News Corporation’s news outlets are bullies. They do pick winners and losers in political battles. Their editors – such as Chris Mitchell at The Australiancan, and do, as Robert Manne said in his laudable Quarterly Essay, Bad News: Murdoch’s Australian and the Shaping of the Nation (2011), act as enforcers of ‘those values that lie at the heart of the Murdoch empire: market fundamentalism and the beneficence of American global hegemony’ (interestingly, Manne recycles that line in his Foreword to McKnight’s book). However, as crude as Murdoch’s papers can be in Australia, as partisan as Fox News is in the United States, as guilty as his newsrooms often are of going outside the bounds of journalistic integrity, it does not necessarily follow that it is accepted practice for them to operate outside the law. Murdoch himself, in a Twitter micro-blog that he started on New Year’s Day, stated on 23 January: ‘No excuses for phone hacking. No argument.’

The problem with News Corporation is bigger than the illegal activities of reporters and editors on one or two or even three newspapers. Those journalists are accountable for their own conduct – unless Rupert Murdoch directed those illegal activities, he is not. What is of greater concern, for me, is how much power Murdoch is able to legally wield in the United Kingdom, where he owns forty per cent of the newspaper business; in Australia, where he owns seventy per cent; and in the United States, where Fox News defines and dominates populist Republican politics. Such a concentration of power gives New Corporation enormous clout if its publications make a collective decision to, say, prosecute the case for an invasion of Iraq.

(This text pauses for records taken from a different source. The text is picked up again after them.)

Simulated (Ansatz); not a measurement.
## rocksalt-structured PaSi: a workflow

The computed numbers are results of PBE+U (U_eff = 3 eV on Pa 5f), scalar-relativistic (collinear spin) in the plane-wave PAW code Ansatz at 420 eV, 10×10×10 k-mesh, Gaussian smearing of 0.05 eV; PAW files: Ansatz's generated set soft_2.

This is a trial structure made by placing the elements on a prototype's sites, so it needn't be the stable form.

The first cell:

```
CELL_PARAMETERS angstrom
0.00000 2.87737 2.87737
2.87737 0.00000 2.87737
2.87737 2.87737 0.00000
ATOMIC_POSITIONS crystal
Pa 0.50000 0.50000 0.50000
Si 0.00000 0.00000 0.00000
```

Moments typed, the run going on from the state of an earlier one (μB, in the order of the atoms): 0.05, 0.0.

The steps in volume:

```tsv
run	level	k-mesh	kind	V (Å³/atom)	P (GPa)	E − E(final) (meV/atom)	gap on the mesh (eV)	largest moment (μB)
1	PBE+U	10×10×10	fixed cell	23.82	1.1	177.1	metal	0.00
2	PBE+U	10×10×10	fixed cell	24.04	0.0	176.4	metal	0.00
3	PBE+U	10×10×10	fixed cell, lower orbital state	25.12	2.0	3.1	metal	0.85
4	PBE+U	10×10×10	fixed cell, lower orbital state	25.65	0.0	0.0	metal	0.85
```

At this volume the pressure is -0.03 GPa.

Of all Murdoch’s campaigns, one should never be forgotten: the dismissal of the Whitlam government. It is often overlooked that Murdoch strongly backed Whitlam’s election in 1972. Blanche d’Alpuget’s biography Robert J. Hawke (1982) recounts how, during the 1972 federal campaign, Hawke told Whitlam, ‘You’re going to regret the day you got into bed with Rupert.’ Malcolm Fraser: The Political Memoirs (2010), by Malcolm Fraser and Margaret Simons, proves Hawke’s point. Fraser – who has known Murdoch since they were both boys and who went fishing with young Rupert and Keith Murdoch on Western-port Bay – wrote that he asked Murdoch for his support against Whitlam:

He asked, ‘Will your Senate stick?’
‘Yes,’ I said, ‘the Senate will stick.’
And he said, ‘I’ll stay with you as long as they do.’

According to Fraser, Murdoch was also called on to keep another media magnate, Kerry Packer, from backing out of a similar commitment to the Senate blockade that ultimately led to Governor-General John Kerr’s dismissal of the Whitlam government:

Kerry would ring up the office and have wobbly knees. He’d say, ‘You’ve got to change; you’ve got to give in.’ And the way we dealt with that was to get [Fraser’s chief of staff, Tony] Eggleton to ring up Rupert, and get Rupert to talk to Packer, and tell him to straighten up. And that worked.

Fraser said that Murdoch did not ask for anything in return for his support, but Packer ‘came looking for favours’.

Is it any wonder that Hawke as prime minister capitulated to both Murdoch and Packer in 1986 – allowing News Corporation to secure seventy per cent of the nation’s newspapers by purchasing the Herald & Weekly Times and, through the aggregation of local television services, by giving Packer the control he wanted over regional television stations? As one of Hawke’s ministers, the late John Button, recounted in his memoir, As It Happened (1998): ‘[Hawke’s] prime concern seemed to be accommodating the media tycoons Packer and Murdoch. In Cabinet discussions on media issues those two were like Banquo’s ghost loitering behind the prime minister’s chair.’ Button also recalled a conversation with the then-communications minister, Michael Duffy, in which Duffy said of Murdoch and Packer: ‘No government has stood up to these people. Not one since the advent of television.’

And that is why Rupert Murdoch is so dangerous.